[Lustre-devel] How store HSM metadata in MDT ?

Wed Jul 9 06:25:38 PDT 2008

Peter Braam a écrit :
> 1. The HSM or a database associated with it implements a table to map FIDs
> to stored HSM versions of a file, with other metadata it may need to
> maintain its archives.

Ok

> 2. An HSM utility can query and learn about the versions stored for a fid
> (or file name).  A "restore" function can copy any version out of the HSM
> and place it in the file system.  This is similar to restoring a file from a
> backup archive.

Ok, that's copy-in.

> 3. The file system only has attributes to indicate the state of the primary
> archived copy (probably the last fully archived copy of the file), and can
> retrieve that file on demand (without user intervention).

Ok. Still need to store the purge window on MDT and OST to raise cache 
misses.
How Lustre will update this information if user can use a HSM command 
directly, by-passing Lustre? He can change the file copies present in 
the HSM without Lustre knowing it.

> 4. The HSM database will allow files in snapshots to be encoded with (fsid,
> fid) or something similar.

Can we consider there is always a default snapshot?
The ID will always be done with FSID+FID ? Or should we consider a 
special case when snapshotting is not enabled ?

>> There is no namespace tricks, no huge API changes, always one version of
>> a file in Lustre, just few functions added to 'lfs' command.
> 
> NO - this will not be an lfs command.  This is an HSM command.

Could you present a use case of how user will explicitly make backups 
and restore an older copy using the HSM command and no Lustre component?

Doing this, the client nodes should be able to communicate with the HSM 
infrastructure, using specific network protocols, and so on.
You will need to set up your Lustre network and then your HSM network 
even if HSM just need to talk with the Lustre agent.

> 1. how is a bare metal restore arranged (ie. How is metadata moved into the
> HSM)?  Can this restore put files in a file system different than Lustre?

Until now, the metadata were stored inside Lustre, so this was not 
needed. Now, we must add a way for the archiving tool to "setattr" this 
data when restoring a file.

About a different filesystem, this will depend on the features used by 
the archiving tool to copy back the data and metadata. If those are 
standard, the file could be put in a different filesystem.

> 2. how are small files grouped then "tar'd up" and how are we setting the
> attributes of the inodes of the files that have been placed in the HSM after
> this?  How does the index entry for the fids in the HSM database function?
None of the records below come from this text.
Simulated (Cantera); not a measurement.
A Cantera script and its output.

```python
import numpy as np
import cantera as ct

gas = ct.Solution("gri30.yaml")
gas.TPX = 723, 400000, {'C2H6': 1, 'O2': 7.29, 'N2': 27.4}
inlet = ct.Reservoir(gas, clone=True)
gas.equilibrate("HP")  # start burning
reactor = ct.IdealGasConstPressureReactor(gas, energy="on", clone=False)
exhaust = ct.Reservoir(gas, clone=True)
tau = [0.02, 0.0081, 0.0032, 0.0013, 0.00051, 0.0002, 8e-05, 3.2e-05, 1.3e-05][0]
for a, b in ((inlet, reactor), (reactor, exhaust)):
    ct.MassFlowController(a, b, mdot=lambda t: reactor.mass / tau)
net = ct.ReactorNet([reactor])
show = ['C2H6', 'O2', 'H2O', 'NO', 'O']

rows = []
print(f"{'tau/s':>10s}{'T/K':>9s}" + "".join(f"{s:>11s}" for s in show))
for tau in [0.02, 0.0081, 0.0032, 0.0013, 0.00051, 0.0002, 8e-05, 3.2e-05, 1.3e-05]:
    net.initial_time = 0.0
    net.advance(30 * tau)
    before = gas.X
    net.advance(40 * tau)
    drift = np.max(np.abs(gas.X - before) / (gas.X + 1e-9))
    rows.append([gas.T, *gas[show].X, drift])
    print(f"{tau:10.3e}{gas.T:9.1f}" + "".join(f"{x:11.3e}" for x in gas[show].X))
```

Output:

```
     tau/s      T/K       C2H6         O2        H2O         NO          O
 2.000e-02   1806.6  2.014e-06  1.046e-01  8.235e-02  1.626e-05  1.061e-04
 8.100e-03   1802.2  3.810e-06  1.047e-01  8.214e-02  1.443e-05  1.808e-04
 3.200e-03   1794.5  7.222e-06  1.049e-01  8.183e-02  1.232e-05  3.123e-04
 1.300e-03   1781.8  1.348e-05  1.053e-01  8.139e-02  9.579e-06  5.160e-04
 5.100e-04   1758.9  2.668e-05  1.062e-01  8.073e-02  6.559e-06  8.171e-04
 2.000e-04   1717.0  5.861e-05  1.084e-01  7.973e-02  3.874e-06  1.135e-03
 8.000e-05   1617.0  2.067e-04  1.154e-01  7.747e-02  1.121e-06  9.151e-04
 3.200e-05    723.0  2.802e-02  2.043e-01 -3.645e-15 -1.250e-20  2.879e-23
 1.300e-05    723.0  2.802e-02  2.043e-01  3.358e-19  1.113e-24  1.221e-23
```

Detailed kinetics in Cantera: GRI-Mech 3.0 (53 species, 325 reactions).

Presently, just the archiving tool was supposed to support such feature, 
to avoid having to recode them later (various tools will be needed for 
the various existing HSMs and their development won't be centralized) 
when we will add this kind of feature.
There is no defined mechanism for grouping file into the HSM presently.

> 3. how are multiple coordinators and agents utilized to distribute load so
> that the HSM can keep up with massive small file creation?

One coordinator per MDT.
The coordinator deals only with its MDT files.
The coordinator dispatches their requests on the agents with a 
round-robin. Agents can refuse requests if they cannot handle them (too 
busy). Coordinator try another one. If no agent are available, it 
postpones the request.

-- 
Aurelien Degremont
CEA